In most of the case including yours, Standard Analyzer
is sufficient. Also, it is default analyzer in ElasticSearch and it provides grammar based tokenization
. For example:
"The 2 QUICK Brown-Foxes jumped over the lazy dog's bone."
will be tokenized into [ the, 2, quick, brown, foxes, jumped, over, the, lazy, dog's, bone ]
.
In your case, domain names are tokenized into list of terms as [techtarget, americanexpress, theamericanexpress, thefacebook]
.
Why query search for facebook
doesnot return anything?
Because, there is no facebook
term stored in the dictionary and hence search result return no data. Whats going on is that ES try to find search term facebook
in the dictionary but the dictionary only contain thefacebook
and hence search return no result.
Solution:
In order to match search term facebook
with thefacebook
, you need to wrap wildcards around your search term i.e. .*facebook
will match thefacebook
. However, you should know that using regex will have a performance overheads.
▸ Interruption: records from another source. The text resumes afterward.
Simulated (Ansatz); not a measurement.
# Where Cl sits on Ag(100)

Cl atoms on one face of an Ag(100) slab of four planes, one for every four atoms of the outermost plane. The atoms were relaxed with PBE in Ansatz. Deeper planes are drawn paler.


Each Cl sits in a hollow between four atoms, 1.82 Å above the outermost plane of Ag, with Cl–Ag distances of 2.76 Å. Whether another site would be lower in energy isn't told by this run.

Other workaround is that you can use synonyms. What synonyms does is that you can specify synonyms (list of alternative search terms) for your search terms. e.g. "facebook, thefacebook, facebooksocial, fb, fbook"
, with these synonyms, you can provide any of search term from these synonyms, the it will match with any of these synonyms. i.e. If your search term is facebook
and your domain is stored as thefacebook
then the search will be matched.
Also, for prioritization you need to first understand how scoring work in ES and then you can use Boosting.